S3 storage configuration
Pre-aggregates require a dedicated S3 bucket separate from your main Lightdash results cache bucket. This prevents query history cleanup from deleting active materialization files.
| Variable | Required | Description | Fallback |
|---|
S3_ENDPOINT | Yes | S3-compatible endpoint URL | — |
PRE_AGGREGATE_RESULTS_S3_BUCKET | Yes | Dedicated bucket for materialized data | — |
PRE_AGGREGATE_RESULTS_S3_REGION | Yes | S3 region for the bucket | — |
PRE_AGGREGATE_RESULTS_S3_ACCESS_KEY | No | Access key for the bucket | S3_ACCESS_KEY |
PRE_AGGREGATE_RESULTS_S3_SECRET_KEY | No | Secret key for the bucket | S3_SECRET_KEY |
S3_ENDPOINT and S3_FORCE_PATH_STYLE are inherited from your base S3 configuration. Access keys fall back to the base S3 credentials if not set separately.
AWS S3
Google Cloud Storage
MinIO
configMap:
S3_ENDPOINT: "https://s3.us-east-1.amazonaws.com"
PRE_AGGREGATE_RESULTS_S3_BUCKET: "my-lightdash-pre-aggs"
PRE_AGGREGATE_RESULTS_S3_REGION: "us-east-1"
secrets:
PRE_AGGREGATE_RESULTS_S3_ACCESS_KEY: "AKIA..."
PRE_AGGREGATE_RESULTS_S3_SECRET_KEY: "..."
GCS is S3-compatible via HMAC keys. Generate an HMAC key pair in Cloud Storage > Settings > Interoperability.configMap:
S3_ENDPOINT: "https://storage.googleapis.com"
PRE_AGGREGATE_RESULTS_S3_BUCKET: "my-lightdash-pre-aggs"
PRE_AGGREGATE_RESULTS_S3_REGION: "auto"
secrets:
PRE_AGGREGATE_RESULTS_S3_ACCESS_KEY: "GOOG..."
PRE_AGGREGATE_RESULTS_S3_SECRET_KEY: "..."
configMap:
S3_ENDPOINT: "https://minio.example.com"
S3_FORCE_PATH_STYLE: "true"
PRE_AGGREGATE_RESULTS_S3_BUCKET: "lightdash-pre-aggs"
PRE_AGGREGATE_RESULTS_S3_REGION: "us-east-1"
secrets:
PRE_AGGREGATE_RESULTS_S3_ACCESS_KEY: "minioadmin"
PRE_AGGREGATE_RESULTS_S3_SECRET_KEY: "..."

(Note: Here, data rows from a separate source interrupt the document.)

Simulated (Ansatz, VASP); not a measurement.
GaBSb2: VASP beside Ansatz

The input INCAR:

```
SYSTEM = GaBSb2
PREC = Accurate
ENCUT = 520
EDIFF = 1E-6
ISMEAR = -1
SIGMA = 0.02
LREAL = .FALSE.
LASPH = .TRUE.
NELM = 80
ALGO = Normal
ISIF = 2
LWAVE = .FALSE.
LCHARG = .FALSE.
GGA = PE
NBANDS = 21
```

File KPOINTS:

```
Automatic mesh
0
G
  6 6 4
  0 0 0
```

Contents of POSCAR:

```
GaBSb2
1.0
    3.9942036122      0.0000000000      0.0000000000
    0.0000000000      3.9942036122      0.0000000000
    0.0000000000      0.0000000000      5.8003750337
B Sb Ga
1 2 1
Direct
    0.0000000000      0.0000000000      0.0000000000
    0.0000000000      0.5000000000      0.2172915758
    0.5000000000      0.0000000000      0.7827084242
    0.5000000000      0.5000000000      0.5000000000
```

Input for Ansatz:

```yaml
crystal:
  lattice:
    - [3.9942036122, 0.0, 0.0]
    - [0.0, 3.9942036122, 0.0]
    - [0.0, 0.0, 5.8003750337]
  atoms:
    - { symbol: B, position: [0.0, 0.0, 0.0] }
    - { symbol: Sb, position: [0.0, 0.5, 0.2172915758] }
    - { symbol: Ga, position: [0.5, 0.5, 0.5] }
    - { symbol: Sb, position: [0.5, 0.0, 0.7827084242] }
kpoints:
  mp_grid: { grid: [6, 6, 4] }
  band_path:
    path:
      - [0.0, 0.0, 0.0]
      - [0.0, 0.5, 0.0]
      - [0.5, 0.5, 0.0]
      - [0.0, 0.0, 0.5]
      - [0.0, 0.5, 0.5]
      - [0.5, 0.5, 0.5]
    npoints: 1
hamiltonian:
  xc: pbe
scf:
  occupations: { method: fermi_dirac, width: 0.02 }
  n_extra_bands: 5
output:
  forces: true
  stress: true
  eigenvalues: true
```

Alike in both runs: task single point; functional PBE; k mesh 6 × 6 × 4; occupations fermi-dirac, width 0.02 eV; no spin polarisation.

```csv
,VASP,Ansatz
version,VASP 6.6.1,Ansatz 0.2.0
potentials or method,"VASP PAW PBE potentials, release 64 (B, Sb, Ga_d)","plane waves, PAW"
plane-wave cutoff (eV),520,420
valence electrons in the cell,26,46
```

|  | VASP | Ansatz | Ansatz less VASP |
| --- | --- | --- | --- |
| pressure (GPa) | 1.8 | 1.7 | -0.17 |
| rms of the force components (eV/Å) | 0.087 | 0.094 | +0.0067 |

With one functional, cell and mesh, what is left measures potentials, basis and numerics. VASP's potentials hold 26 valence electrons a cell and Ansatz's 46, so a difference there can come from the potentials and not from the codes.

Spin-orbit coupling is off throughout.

We recommend setting a retention / lifecycle policy on the pre-aggregate bucket to automatically clean up old files. Lightdash manages its own materializations, but a lifecycle policy prevents orphaned files from accumulating. Choose a retention period that makes sense for your deployment.
Configuration reference
All configuration is set through your Helm values.yaml under preAggregateNatsWorker:
Scaling
| Helm value | Default | Description |
|---|
preAggregateNatsWorker.replicas | 1 | Number of worker pods. Scale horizontally for more parallel capacity. |
preAggregateNatsWorker.concurrency | 100 | Maximum concurrent jobs per pod. Maps to NATS_WORKER_CONCURRENCY env var. |
Resources
| Helm value | Recommended (request) | Recommended (limit) | Description |
|---|
preAggregateNatsWorker.resources.requests.cpu | 650m | — | CPU request per pod |
preAggregateNatsWorker.resources.requests.memory | 4Gi | 4Gi | Memory request and limit per pod |
preAggregateNatsWorker.resources.requests.ephemeral-storage | 9Gi | 9Gi | Local disk for temporary files during materialization |
Pre-aggregate workers need significantly more resources than warehouse workers because they run DuckDB in-process for both materializing data and serving queries against materialized data.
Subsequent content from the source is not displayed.